Later in the Fox & Friends segment, co-host Brian Kilmeade embraced Carlson’s conspiratorial claim that federal agents were behind the Capitol riots, saying he had found “indications that the FBI was actually pushing for this invasion?” This theory, meanwhile, has been debunked repeatedly.

Carlson naturally took his “just asking questions” approach to this topic, wondering aloud why “some of the people who apparently did coordinate the breach of the Capitol have not been indicted” before adding that “we can't get a straight answer.” (Legal experts have already pointed out that the government can’t name undercover agents as unindicted co-conspirators.)

After insisting that his Patriot Purge series is “rock-solid factually,” Carlson again claimed the Washington Post published its huge deep-dive in the events surrounding Jab. 6 as a rebuttal to his trailer.

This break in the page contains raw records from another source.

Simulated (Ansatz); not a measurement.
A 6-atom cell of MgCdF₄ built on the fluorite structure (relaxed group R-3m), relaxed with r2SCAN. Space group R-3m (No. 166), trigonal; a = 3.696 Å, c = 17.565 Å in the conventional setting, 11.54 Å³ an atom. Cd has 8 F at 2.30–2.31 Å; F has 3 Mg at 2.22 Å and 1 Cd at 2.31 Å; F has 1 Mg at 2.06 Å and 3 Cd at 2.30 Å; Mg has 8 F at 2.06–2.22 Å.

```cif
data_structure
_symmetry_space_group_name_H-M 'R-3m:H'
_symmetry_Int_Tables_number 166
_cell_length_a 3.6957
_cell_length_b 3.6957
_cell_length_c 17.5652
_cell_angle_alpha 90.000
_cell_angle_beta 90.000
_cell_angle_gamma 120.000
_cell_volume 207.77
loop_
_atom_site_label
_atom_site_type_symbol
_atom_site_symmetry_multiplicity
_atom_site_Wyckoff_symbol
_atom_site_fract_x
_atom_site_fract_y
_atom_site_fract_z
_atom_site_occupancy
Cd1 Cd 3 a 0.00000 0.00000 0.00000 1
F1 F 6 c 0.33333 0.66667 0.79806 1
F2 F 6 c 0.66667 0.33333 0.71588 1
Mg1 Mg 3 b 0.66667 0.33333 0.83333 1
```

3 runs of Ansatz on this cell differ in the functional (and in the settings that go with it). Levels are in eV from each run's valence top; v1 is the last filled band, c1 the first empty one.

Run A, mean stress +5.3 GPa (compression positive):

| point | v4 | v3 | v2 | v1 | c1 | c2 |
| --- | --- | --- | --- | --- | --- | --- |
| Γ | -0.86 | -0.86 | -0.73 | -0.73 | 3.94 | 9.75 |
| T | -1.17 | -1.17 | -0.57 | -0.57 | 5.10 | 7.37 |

“The idea that The Washington Post spent 75 reporters’ time rebutting a trailer tells you they don't want you to know what actually happened,” he exclaimed. “They're hysterical and ask yourself, why are they hysterical?”

Additionally, Fox & Friends giving Carlson a few minutes of airtime to promote his Fox Nation show comes amid rumblings that the network is somehow trying to distance itself from the controversial series. The Daily Dot reported that a Fox News spokesperson reached out to the outlet to make “clear” that the special is airing on the paywalled subscription service and that “Tucker Carlson Originals is not for the channel.”